Grade 12 Motion Problem Question

[socialfox1]

Hi there everyone, I just finished this question but have no idea whether it is right or wrong. I have attached a picture of my work and so can anyone just look it over and see if it is correct please? I've uploaded the question sheet (focus on number 4 only) and my answer to number 4.

Thank you and have a blessed day!

 

[BvU]

Wonderful. Pick up the template and try again. Be meticulous.
And: we will try to help you. Please give us a chance.

 

[socialfox1]

Hi thanks for checking it over, any chance you can tell me where I went wrong so I can focus on that area please?

 

[BvU]

No, what I asked was: Pick up the template and try again. Be meticulous.

 

[socialfox1]

Okay, I assume you mean I had it wrong, I will try again then.

 

[BvU]

I can't for the life of me figure out if you had it right or wrong. Picking up the template means sorting out what is asked, what ammo you have to answer and what exactly you have done so far.

Homework Statement

Homework Equations

The Attempt at a Solution

PF rule is: you don't bother to help us help you, then you'll be last in line.

Please understand that from what you gave us so far it is excruciatingly difficult to understand what you are working on and where exactly you run into trouble.

And in spite of this severe response: welcome to PF. If we can, we will help.

 

[socialfox1]

Whoops, sorry about that first time here...

1. Problem:
The Gingerbread Man and the Pillsbury Dough Boy decides to settle their long standing differences on the track. Being very confident in his superior athleticism. The GBM decides to give the PDB a head start of 20m. The GBM achieves an instantaneous velocity of 10m/s. Dough boy knows he cannot beat the GBM fairly so he jumps into his Dough Mobile which accelerates at 2m/s^2. When will the GBM pass DB? What is DB's velocity when GBM passes DB? Which baked good will win the race if it is 80m long?

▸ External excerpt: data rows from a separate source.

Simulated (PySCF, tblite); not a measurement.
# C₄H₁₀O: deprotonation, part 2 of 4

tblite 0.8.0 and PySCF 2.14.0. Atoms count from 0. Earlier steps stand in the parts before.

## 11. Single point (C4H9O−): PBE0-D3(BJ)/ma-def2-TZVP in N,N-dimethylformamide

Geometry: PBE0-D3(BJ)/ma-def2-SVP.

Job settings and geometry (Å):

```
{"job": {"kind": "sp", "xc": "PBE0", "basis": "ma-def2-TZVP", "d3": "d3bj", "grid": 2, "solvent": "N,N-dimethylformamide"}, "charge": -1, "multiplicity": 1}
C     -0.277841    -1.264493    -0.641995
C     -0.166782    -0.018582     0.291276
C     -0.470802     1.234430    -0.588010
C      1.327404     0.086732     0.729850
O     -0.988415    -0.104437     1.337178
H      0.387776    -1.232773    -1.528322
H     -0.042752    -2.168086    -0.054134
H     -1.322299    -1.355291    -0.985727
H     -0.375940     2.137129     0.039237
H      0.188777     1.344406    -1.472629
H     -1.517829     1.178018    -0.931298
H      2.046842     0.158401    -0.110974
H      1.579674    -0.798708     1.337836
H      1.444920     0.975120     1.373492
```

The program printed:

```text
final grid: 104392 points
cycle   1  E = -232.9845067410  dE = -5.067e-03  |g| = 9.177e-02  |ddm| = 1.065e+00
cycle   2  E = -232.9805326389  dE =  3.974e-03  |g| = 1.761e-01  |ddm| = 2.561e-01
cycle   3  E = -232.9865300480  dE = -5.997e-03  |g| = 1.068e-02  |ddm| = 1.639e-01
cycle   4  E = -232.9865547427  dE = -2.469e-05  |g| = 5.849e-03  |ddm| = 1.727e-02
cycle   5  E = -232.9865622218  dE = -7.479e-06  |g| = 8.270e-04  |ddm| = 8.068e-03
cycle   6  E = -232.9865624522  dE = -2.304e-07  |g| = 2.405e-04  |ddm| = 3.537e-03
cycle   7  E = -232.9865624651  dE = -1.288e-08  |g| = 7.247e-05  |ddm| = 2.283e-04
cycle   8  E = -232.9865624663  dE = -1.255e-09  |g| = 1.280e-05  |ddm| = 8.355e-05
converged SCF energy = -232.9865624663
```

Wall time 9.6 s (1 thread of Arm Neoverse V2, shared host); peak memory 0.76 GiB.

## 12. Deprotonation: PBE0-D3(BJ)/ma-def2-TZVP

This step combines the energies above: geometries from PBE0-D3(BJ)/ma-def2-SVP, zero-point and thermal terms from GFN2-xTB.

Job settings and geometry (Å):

So for the variables, I have the following:
Gingerbread Man:
Delta V= 10m/s
Acceleration = 0

Pillsbury Dough Boy:
Delta Distance = 20m
Acceleration = 2 m/s^2
v1 = 0 m/s
v2 = ? Unknown

2. Homework Equations

Delta D= (v1)(delta t)+0.5(a)(delta t)^2
Delta D= (v2)(delta t)-0.5(a)(delta t)^2
a= (v2-v1)/t

3. Attempt at solutions
I've attached a picture.

I'll keep this template in mind from now on, sorry for not reading the rules.

 

[BvU]

Bravo ! Good story, pleasure to read.
Just a little more sorting out: $\Delta D$ now causes trouble. Until you're fluent with this, better use
$x(t)=x(0)+v_0\ t + {1 \over 2} a\ t^2$

For GBM this means $x(t) = v_0\ t$

For PDB you have $x(t) = {1 \over 2} a\ t^2$

For the thrilling moment of overtaking you have GBM x(t) = PDB x(t) from which you can extract t.

The the x(t) expressions tell you where that happens, which isn't explicitly asked for. But remember the value.

Your other relevant equation is $v(t) = v_0 + a\ t$ right ? The cheat PDB starts at velocity zero so with t known you know the second answer.

For the third answer you say one thing if the x value you noted down is less than 80, the other if it is more. If it is exactly 80, the race is a draw, but I don't expect that!

Good luck and if you catch up with them, bon appetit!

 

[haruspex]

I doubt you're supposed to be solving this using tables of speeds and distances after various times. That's prone to granularity errors. You need to develop the equations.
At time t, how far has GBM gone? At time t, far has PDB gone? What equation can you write to express that GBM catches up with PDB at time t?
(Best practice is to work entirely symbolically, only plugging in numbers at the final step. You need different symbols to represent the given numbers.)